Greenland, Denmark, NATO: Breaking the world we built
The alliance that has underpinned global stability since 1945 could fracture, not because of Moscow or Beijing, but because of decisions made in Washington by Donald Trump.

Out of the ashes of the Second World War, the United States led the creation of several global institutions to ensure we would never again have to fight such a war. We created the United Nations, the World Bank, the International Monetary Fund, and, most importantly, the North Atlantic Treaty Organization.
Decades ago, NATO’s first secretary general, Hastings Ismay, remarked that the purpose of the alliance was “to keep the Soviet Union out, the Americans in, and the Germans down.” Then, aside from the threat of Soviet aggression, the other major threat was that the U.S. would turn its back on European allies and return to the isolationist posture it disastrously pursued in the early 20th century.
Today, NATO faces its greatest threat from an entirely new source: a belligerent United States that may attack a fellow NATO nation.

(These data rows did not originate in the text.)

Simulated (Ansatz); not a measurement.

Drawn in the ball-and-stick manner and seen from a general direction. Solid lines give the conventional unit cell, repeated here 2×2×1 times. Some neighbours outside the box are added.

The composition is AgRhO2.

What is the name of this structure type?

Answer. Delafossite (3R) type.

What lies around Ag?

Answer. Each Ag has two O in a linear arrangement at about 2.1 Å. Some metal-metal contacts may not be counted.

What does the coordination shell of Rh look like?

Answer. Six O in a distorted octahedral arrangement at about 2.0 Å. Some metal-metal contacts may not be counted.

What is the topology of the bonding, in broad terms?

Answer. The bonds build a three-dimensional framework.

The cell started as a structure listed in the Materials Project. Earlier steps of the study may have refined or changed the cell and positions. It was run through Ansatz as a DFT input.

The White House has said President Donald Trump is weighing “a range of options,” explicitly including the use of the U.S. military, in his efforts to control Greenland. If that threat ever becomes reality, NATO as we know it will not survive.
I write this as the lead Democrat for the U.S. congressional delegation to the NATO Parliamentary Assembly, which brings together lawmakers from every NATO member country to provide democratic oversight of the alliance and coordinate on shared security threats.
I also write as someone who believes deeply that NATO is the bedrock of the post-World War II world. It is why Americans and Europeans have avoided a great-power war for nearly 80 years.
NATO endures because of trust: The shared belief that allies do not threaten one another, and that borders are not rewritten by force.
Greenland is a part of the Kingdom of Denmark, a founding member of NATO. A U.S. attack on Greenland would mean the United States using military force against a member of its own alliance.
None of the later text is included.